Demolition of the former police station in Willaston is well under way. It will be cleared in order to provide space for new housing. But for one family, it wasn’t merely a police station, it was a house and in fact was their home.

Retired policeman John Manley and his wife Gill contacted the Examiner just as clearing of trees around the house began and told our reporter Sam Turton how they’d ’lived above the shop’ for four years with their children Robert and Garry during the 1980s when John was stationed there.

Their daughter Kimberley was born after the family moved out of Willaston.

He said: ’We lived here as a family from 1983 to 1987 after which I moved into the traffic department based at police HQ so I was the last resident officer in the police station.

’There were officers based after me, but they operated out of Onchan police station.’

When John first joined the Constabulary in 1981, they were residents in Onchan at the police house, before John took up the full-time posting at Willaston.

Despite being based in Onchan, he actually served in Douglas at that time.

He said: ’All our children went to Willaston primary school.’

For Gill, it was the second time she had lived in the station. She was born there when her father was stationed in Willaston.

She said: ’My father Archie Corkill was a serving police officer and I was born at home.

’We lived there until I was eight when we moved to Port St Mary police station.

’At that time when a police officer moved, the whole family had to move. After that we went to Onchan.’

There were actually two separate living quarters in the building. Gill grew up in 18 and later moved into 18A after she and John were married.

She said going from one to the other, leaving in 1966 and returning in 1983 as well as having their own children there, was ’like going full circle’ for her.

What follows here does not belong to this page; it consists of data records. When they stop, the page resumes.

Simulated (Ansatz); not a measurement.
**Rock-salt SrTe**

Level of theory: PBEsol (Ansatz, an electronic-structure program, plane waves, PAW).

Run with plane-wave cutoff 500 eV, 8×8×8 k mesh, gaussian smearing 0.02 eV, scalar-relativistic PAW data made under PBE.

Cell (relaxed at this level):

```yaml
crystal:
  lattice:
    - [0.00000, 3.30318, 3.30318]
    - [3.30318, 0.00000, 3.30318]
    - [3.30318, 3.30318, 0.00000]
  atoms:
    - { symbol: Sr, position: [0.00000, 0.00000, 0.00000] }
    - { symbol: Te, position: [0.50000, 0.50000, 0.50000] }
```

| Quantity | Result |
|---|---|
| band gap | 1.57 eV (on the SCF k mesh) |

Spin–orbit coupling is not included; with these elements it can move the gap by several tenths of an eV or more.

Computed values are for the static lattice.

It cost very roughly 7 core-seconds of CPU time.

Gill added: ’Growing up in a police station was no different to anywhere else, it’s just your family home. Apart from sometimes you would get people calling at the door with unusual things.

’It’s actually really good living in a police station as you’re right in the middle of the community. You’re at the bus stop, the church, the shops, the school, everything is central to the police station.’

John added: ’They talk about community policing, but in those days it truly was community policing in that we went to the same shop, our children went to the same schools, people came and knocked on our door or stopped us in the street or in the shop if they had a problem.

’Despite the modern approach, that was truly community policing. You never were off-duty.

’People would knock on the door any time of day or night and if I was out on patrol, they’d speak to Gill and she’d have to pass a message on.’

Gill added: ’Then the police would be out playing football on the field with the local kids and they became a friend to the kids but I don’t think it’s like that now.’

The couple said they are both ’very sad’ to see the building being demolished as they had many happy memories there.

John has been retired from the police for 10 years having spent time at Castletown police station as a control room sergeant in Douglas and finally spending his last two years in the Force as the last police officer to prosecute for the Chief Constable before that duty transferred to the Attorney General’s Office in 2007.

Even after that date, he was seconded to the AG’s office to continue in that role until he retired in November 2009.

John said the biggest transformation during his time in the police was the technology.

He explained: ’When I first joined, radios were very touch and go, there were many blackspots. We had no computers, so technology was the biggest advance in the time I served and since I retired.’